I’ve seen this a couple of times in recent weeks (March 2019), always mixed in with a longer visit involving known FB UAs. I don’t get a lot of facebook, so it may be a little older, though probably not a lot.
tangor
10:51 pm on Mar 31, 2019 (gmt 0)
Thanks for the eagle eye, lucy24 ... made me look. My time frame is very close to yours (Feb 2019, last week of the month).
wilderness
11:31 am on Apr 1, 2019 (gmt 0)
solitary request in Feb 2019 and was immediately following a duplicate request for an image where the Blank UA was denied.
lucy24
5:21 pm on Apr 1, 2019 (gmt 0)
where the Blank UA was denied
Yes, I've had to poke a hole in my no-UA ban purely for Facebook’s benefit. This annoys me.
wilderness
6:26 pm on Apr 1, 2019 (gmt 0)
lucy, Kudos to you. I recently added that IP's can into my denies. Their simply no benefit to my site. Course, everyone is not me.
lucy24
6:34 pm on Apr 1, 2019 (gmt 0)
Frankly, there is no earthly reason why facebook can’t choose to be robots.txt compliant, as the twitterbot is. But it does occasionally result in added human visitors, so they’re exempt.
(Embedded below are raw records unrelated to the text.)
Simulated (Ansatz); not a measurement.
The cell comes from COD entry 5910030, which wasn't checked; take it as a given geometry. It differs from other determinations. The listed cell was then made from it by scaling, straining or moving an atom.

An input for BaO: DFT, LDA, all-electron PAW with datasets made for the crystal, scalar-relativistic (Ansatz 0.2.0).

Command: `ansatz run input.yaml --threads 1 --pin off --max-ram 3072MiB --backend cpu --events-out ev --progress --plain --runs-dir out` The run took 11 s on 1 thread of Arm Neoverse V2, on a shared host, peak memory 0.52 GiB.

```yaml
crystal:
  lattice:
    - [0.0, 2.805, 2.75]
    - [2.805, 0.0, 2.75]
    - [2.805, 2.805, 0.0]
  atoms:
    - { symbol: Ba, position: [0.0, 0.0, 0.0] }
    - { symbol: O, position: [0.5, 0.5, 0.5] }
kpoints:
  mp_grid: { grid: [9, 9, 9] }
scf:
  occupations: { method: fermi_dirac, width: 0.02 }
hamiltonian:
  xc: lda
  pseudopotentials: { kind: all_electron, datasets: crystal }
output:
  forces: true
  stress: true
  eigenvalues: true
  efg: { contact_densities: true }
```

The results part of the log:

Now, here’s a scary thought. (Whoops! This is April Fool's Day and it ought to be Halloween for what I am about to say.) Suppose the Googlebot suddenly decided not to bother about robots.txt compliance. What would webmasters do?
tangor
7:40 pm on Apr 1, 2019 (gmt 0)
That would be expelling bricks in distress ... (chose to keep the language clean). Otherwise, it would be a very messy experience!
iamlost
1:21 am on Apr 2, 2019 (gmt 0)
@lucy24: Suppose the Googlebot suddenly decided not to bother about robots.txt compliance. What would webmasters do?
1. run rDNS sequence as usual to confirm if legit. 2. if not legit block. 3. if legit allow except block as per ignored robots.txt directives. Always hope for best behaviour but prepare for worst.